In the fall of 2012, Holy Cross junior roommates Jeff Reppucci and Derek Kump decided that they wanted to step outside their campus gates and learn a bit more about the greater city of Worcester, MA—a city that, despite being the second largest in New England, can feel like it's far removed for many of the 35,000+ college students who call Worcester home every year. Being college hockey players, Reppucci and Kump’s natural connection to the community was through sports. They visited recreational spaces like parks and schoolyards, but found spaces that were either non-existent or in serious disrepair. Thus, the inspiration for Working for Worcester was born: Reppucci and Kump launched an organization dedicated to mobilizing college students to improve recreation infrastructure and opportunities within neighborhoods across the city.
IN THE 6 WEEKS LEADING UP TO THE FIRST “BUILD DAY” ON APRIL 20TH, THE 8 HOLY CROSS STUDENTS WERE ABLE TO ENGAGE MORE THAN A DOZEN CORPORATIONS TO RAISE $60,000+, REACH 6 AREA COLLEGES TO RECRUIT 500+ VOLUNTEERS, AND COLLABORATE WITH ORGANIZATIONS TO PLAN 12 EXCITING COMMUNITY RENOVATION PROJECTS.
The alignment of the community’s resources towards the common mission of improving recreation spaces for kids sparked a movement which to date has raised and invested close to $1,000,000 into the community, mobilizing 4,000+ volunteers to renovate 100+ community spaces and schools. The project, which began with mere college-student optimism, is currently in its sixth consecutive year, still mobilizing partners, raising hundreds-of-thousands of dollars, and putting thousands of volunteers into the community. Beyond new recreation infrastructure, the project has fundamentally changed the way that local citizens, government, and businesses connect with and view college student citizenship, catalyzing more opportunities for students to engage with previously unexplored neighborhoods and see Worcester as a home, rather than as a mere area code. Working for Worcester’s story goes to show that when seemingly unrelated groups in a community commit to a common mission and share resources, even a small group of wide-eyed college kids can spark a movement that effects visible, tangible change across an entire city.
REPPUCCI AND KUMP LAUNCHED AN ORGANIZATION DEDICATED TO MOBILIZING COLLEGE STUDENTS TO IMPROVE RECREATION INFRASTRUCTURE AND OPPORTUNITIES IN NEIGHBORHOODS ACROSS THE CITY.

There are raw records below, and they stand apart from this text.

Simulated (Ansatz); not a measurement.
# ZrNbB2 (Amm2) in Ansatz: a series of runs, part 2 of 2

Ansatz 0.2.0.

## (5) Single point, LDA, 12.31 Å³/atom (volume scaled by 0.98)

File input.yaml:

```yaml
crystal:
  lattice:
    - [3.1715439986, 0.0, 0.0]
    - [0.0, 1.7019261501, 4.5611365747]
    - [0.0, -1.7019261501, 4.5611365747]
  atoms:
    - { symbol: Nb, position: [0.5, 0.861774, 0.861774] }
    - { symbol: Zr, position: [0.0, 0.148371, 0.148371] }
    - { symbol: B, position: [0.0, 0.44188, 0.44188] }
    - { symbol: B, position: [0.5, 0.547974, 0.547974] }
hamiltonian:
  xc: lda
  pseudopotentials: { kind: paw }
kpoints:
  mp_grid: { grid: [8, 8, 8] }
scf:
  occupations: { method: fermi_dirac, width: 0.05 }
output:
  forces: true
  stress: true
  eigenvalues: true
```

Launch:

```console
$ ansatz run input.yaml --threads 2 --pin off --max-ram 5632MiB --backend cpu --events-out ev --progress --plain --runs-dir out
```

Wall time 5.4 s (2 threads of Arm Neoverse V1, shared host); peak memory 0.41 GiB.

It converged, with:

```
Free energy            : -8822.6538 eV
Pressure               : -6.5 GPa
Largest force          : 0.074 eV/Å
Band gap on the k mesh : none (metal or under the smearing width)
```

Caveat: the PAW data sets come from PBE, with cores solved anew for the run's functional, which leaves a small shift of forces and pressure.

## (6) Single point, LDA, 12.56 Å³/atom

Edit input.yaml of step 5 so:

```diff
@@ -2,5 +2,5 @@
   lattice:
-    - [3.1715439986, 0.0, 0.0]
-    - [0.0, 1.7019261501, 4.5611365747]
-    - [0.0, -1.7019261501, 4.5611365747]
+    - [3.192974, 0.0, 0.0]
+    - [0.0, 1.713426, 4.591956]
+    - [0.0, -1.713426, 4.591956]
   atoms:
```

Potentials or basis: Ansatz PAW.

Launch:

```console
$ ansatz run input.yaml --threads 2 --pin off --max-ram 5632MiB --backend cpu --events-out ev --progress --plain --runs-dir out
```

As Reppucci and Kump brought the idea to campus leaders, friends, and local advocates, the vision for W4W picked up momentum and grew with the addition of every enthusiastic college student. Soon, they were leading a small team at Holy Cross; meeting in a dorm room at all hours of the night; and working to build partnerships, connect with worthy sites, and engage donors. After a few months, the team had connected with wonderful community sites such as South High School and the Worcester Youth Center to design renovation projects like a new playground and a first-rate dance studio. The vision also grew to a citywide service day to mobilize everyone from corporations to college students to create these spaces in one giant day of community service and pride. The date was set for April 20th, but by mid-February, the team found itself with only a few thousand dollars raised through grassroots donations and roughly 100 committed volunteers. They had no corporate sponsors and were struggling to connect with the right local leaders. At the end of February, thanks to inspiring connections with leaders like the Mayor’s Office and the United Way of Central, MA, the W4W team found themselves in front of boardrooms at some of Worcester’s major businesses and civic groups. The vision proved strong enough to rally the community. In the six weeks leading up to the first “build day” on April 20th, the eight Holy Cross students were able to engage more than a dozen corporations and raise $60,000+, recruit 500+ volunteers from six area colleges, and plan twelve exciting community renovation projects like playgrounds, community gardens, schoolyard basketball courts, and many more. The ultimate execution was a powerful moment for the students of W4W, college citizenship, and the city as close to 700 people descended onto the W4W kick-off rally and then wielded shovels, hammers, and brushes to get to work for the kids!
TO DATE, COLLEGE STUDENT LEADERS HAVE RAISED AND INVESTED OVER $1,000,000 INTO THE COMMUNITY, MOBILIZED 10,000+ VOLUNTEERS TO RENOVATE 100+ COMMUNITY SPACES AND SCHOOLS.